The lack of details over the agreements suggest the two sides are yet to finalise the primary agreements, according to Lu Xiang, a researcher with the Chinese Academy of Social Sciences, a think tank with the central government, according to Reuters.

Chinese purchases of energy from the US would require additional investment in America’s infrastructure, but America would be reluctant to make this commitment without “detailed promises from the Chinese side and mutual trust”.

Lu added that more details could be expected after Ross’s trip to Beijing, when the two sides could finalise deals about energy purchases.

Mnuchin told Fox News that the two sides were looking to double China’s energy purchases from America.

He added that Ross’s trip to Beijing is also expected to confirm China’s purchases in US agriculture to increase by 35 to 40 per cent this year alone.

Trade war averted? China vows to buy more from US, but truce will take time

Mnuchin also said Beijing had pledged to lower tariffs, something that was not included in the joint statement.

“We have very good framework agreements … also about lowering tariffs, China has promised to lower tariffs on many things,” he said.

Lu said he believed discussions about Chinese tariffs had not been disclosed as it would affect trade between China and other countries as well.

Yuan Gangming, an economics professor at Beijing’s Tsinghua Universities, said he believed the two sides had yet to agree on a figure for the reduction in the trade deficit.
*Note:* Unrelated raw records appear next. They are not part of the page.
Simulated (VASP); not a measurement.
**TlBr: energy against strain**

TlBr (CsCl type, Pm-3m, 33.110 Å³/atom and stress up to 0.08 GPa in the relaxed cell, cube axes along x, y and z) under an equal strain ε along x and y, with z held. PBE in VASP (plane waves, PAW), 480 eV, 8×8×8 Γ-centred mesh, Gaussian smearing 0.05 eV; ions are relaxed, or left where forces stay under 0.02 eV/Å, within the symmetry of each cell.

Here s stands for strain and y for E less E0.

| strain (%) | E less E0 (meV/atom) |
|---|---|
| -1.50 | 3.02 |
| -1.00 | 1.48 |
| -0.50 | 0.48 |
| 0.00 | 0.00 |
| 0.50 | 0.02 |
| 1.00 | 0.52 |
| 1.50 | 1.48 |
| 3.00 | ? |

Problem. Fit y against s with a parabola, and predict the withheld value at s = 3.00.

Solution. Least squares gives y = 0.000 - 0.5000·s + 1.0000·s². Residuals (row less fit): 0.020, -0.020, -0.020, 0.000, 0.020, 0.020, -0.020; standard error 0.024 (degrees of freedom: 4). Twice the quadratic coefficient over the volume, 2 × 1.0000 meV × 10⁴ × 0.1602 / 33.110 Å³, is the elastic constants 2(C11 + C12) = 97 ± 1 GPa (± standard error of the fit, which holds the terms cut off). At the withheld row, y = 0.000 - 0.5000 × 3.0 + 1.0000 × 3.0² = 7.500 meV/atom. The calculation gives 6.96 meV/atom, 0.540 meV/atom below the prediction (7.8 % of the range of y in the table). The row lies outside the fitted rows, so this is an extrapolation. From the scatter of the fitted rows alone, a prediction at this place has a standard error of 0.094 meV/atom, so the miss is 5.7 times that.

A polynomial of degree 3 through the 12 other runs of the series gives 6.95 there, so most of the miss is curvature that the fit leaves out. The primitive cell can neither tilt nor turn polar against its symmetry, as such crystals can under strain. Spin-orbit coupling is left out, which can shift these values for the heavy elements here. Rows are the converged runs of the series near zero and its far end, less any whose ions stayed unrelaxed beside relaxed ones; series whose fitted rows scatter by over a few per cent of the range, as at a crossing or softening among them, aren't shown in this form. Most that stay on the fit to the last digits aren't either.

“I believe the size of the cut is still not agreed on, but the two sides have reached a consensus on the direction of opening China’s imports. They could leave it to the technocrats to fix the numbers .”

As well as the secrecy surrounding the initial agreements, the agreement stimulated a wave of nationalistic sentiment in Chinese state media.

An article in the party mouthpiece People’s Daily on Monday dismissed suggestions that the agreements involved “unilateral concessions” by China.

It argued that the promises to Washington went no further than Xi Jinping’s earlier pledges to open up the Chinese market.

“Xi Jinping said at the Boao Forum [in April] that increasing access to Chinese markets, opening up the financial sector, the automobile industry, lower tariffs for cars, improving the investment environment, protection of intellectual property … were all set directions in China’s reform,” said the article.“Pledges to the US have not exceeded this scope,” it added.

Public opinion in China is highly sensitive to any appearance of making concessions to foreign governments.

For several years Zhu Rongji, China’s premier when the country joined the World Trade Organisation in 2001, faced sustained attacks from some groups at home, who referred to him as a traitor for lifting multiple restrictions on foreign businesses.